All of lore.kernel.org
 help / color / mirror / Atom feed
* [Intel-wired-lan] i40e performance regression after 1.3.9 ?
@ 2016-11-07 16:47 Ray Bellis
  2016-11-07 18:42 ` Alexander Duyck
  0 siblings, 1 reply; 9+ messages in thread
From: Ray Bellis @ 2016-11-07 16:47 UTC (permalink / raw)
  To: intel-wired-lan

Does anyone have any ideas on the performance regression I've reported
on the i40e at https://sourceforge.net/p/e1000/bugs/544/ ?

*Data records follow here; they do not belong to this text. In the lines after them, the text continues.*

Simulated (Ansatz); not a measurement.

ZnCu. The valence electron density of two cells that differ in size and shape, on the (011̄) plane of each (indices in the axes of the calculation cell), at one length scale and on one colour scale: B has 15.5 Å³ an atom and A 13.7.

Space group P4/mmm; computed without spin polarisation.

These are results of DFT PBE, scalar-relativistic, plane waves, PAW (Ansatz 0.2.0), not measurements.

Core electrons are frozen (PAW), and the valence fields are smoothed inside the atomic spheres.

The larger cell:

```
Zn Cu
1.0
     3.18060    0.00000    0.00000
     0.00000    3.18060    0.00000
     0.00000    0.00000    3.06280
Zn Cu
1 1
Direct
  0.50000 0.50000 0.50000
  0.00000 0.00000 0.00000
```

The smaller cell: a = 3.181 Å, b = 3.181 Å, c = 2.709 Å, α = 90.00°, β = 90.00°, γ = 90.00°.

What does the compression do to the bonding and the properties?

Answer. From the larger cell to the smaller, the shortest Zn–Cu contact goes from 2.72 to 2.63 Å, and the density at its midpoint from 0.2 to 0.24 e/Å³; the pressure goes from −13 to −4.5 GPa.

I've got code that with the 1.3.9 driver and kernel 4.3 can achieve 1.3
million packets per second, but if I drop in 1.3.38 or later it drops to
about 500k.

This regression affects off-the-shelf DNS server software packages too.

thanks,

Ray Bellis
ISC Research Fellow


^ permalink raw reply	[flat|nested] 9+ messages in thread

* [Intel-wired-lan] i40e performance regression after 1.3.9 ?
  2016-11-07 16:47 [Intel-wired-lan] i40e performance regression after 1.3.9 ? Ray Bellis
@ 2016-11-07 18:42 ` Alexander Duyck
  2016-11-07 20:16   ` Ray Bellis
  0 siblings, 1 reply; 9+ messages in thread
From: Alexander Duyck @ 2016-11-07 18:42 UTC (permalink / raw)
  To: intel-wired-lan

On Mon, Nov 7, 2016 at 8:47 AM, Ray Bellis <ray@isc.org> wrote:
> Does anyone have any ideas on the performance regression I've reported
> on the i40e at https://sourceforge.net/p/e1000/bugs/544/ ?
>
> I've got code that with the 1.3.9 driver and kernel 4.3 can achieve 1.3
> million packets per second, but if I drop in 1.3.38 or later it drops to
> about 500k.
>
> This regression affects off-the-shelf DNS server software packages too.
>
> thanks,
>
> Ray Bellis
> ISC Research Fellow

Do you know if the packets are being dropped in the Rx path or is the
bottleneck on the Tx side?  It looks like this could be one of a few
things.  Doing a quick git log and git diff between v4.3 and v4.4 the
two things that jump out at me are changes to the Tx tail bumping code
and changes to the interrupt moderation code.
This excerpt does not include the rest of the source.